Do you realise it's pretty condescending to reduce my argument to "you liked them" when I haven't even said that?
But I'll run with it and assume you're against it because you didn't like them, I guess.
Your attitude is extremely transparent. And I said '
essentially', that is, it is based on a personal judgement of worthiness which can be summed up in the phrase I used. Perhaps it was the wrong phrase, but 'you want them to be' is tautological. I've not seen most of the matches for quite obvious reasons, so I cannot make the judgement on whether I would have like watching them. I find cricket of that era more interesting than today's, so I reckon I would have, regardless of the administrative issues. Besides, the rightness or wrongness of those issues does not decide first-class status.
This is patently ridiculous. The Australian team, playing World Series Cricket Supertests during the WSC era was CLEARLY the elite Australian test team of that time. AB DeVilliers (an autonomous individual) choosing not to play for SA in no way correlates with a whole XI of the best cricketers in a nation choosing to play a different comp because of the corruption in the system of the traditional comp worldwide.

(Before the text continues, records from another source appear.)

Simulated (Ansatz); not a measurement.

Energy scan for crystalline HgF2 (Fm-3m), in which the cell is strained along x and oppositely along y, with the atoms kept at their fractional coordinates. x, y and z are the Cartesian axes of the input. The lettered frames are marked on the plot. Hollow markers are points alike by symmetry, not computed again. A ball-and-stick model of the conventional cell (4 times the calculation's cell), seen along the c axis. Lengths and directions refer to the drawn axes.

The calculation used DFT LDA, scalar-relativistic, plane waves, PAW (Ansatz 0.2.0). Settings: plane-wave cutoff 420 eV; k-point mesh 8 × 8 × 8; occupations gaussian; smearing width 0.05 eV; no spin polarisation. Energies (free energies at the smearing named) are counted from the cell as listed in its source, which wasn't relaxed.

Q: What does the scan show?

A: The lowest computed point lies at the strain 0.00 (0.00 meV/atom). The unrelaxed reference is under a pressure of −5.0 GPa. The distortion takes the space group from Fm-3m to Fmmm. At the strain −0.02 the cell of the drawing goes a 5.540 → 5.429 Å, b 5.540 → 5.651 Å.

Perceptions of corruption don't determine first class status. And you say it is 'patently ridiculous', but it is merely extending your own logic. What if one player out of the official eleven
was in the elite. Or two. Or three. Where do you draw the line? Six (i.e. half a team) of Australia's best (or better) players refused to tour in 1912—should that series no longer be considered a proper test series? Jeff Thomson played the 77/78 season in the official system (ironically due to a sponsorship contract preventing him from going Packer). Rodney Hogg took 41 wickets against England in 78/79. Allan Border made his debut for the offical side and averaged 49 at the end of the split. Furthermore, cricket did not just end with Aus or W.I. (or Pakistan, which also had a large number of defections, although they managed to accomodate some of them in official tours as well). England made good its losses, and India and NZ were unaffected (Hadlee's WSC matches were with the permission of the NZCC). What if Packer had only managed to sign up Australian players?
You can bang on as long as you like about governing bodies or defend those in power, but the opinion of anyone with a brain is that WSC supertests were clearly a touger comp than the tests at that time, and the WSC XI was clearly better than the Australian test XI of that time. If you don't wanna add the stats to test or FC stats because "tradition" or whatever, I don't care. I personally would, and I'd acknowledge how good the cricket was in those supertests.
Correctness of arguments does not depend on positions of power. That is the logic deployed by those who want to cover over holes and contradictions in their own thought (but that's a topic much larger than cricket). And I've not defended the ACB's policy towards paying players anyway, I've said that it is irrelevant to considering matches first-class.
Obviously, the opinion of anyone with a brain is that Aus vs. Aus A was tougher than any other paring in whatever OD series that was, so those matches should be given ODI status or something (and in case you forgot, they don't have it). 'How good the cricket was' doesn't matter ultimately, otherwise many tests involving the weaker sides of the twenty-first century would go and scratch sides, unoffical tours, rebel tours, domestic/tour matches, etc. would come in if the logic is to be applied fully rather than in a manner just get in the ones you want.
If you want to acknowledge how good the cricket was, you can say, 'the cricket was really good,' as you indeed do.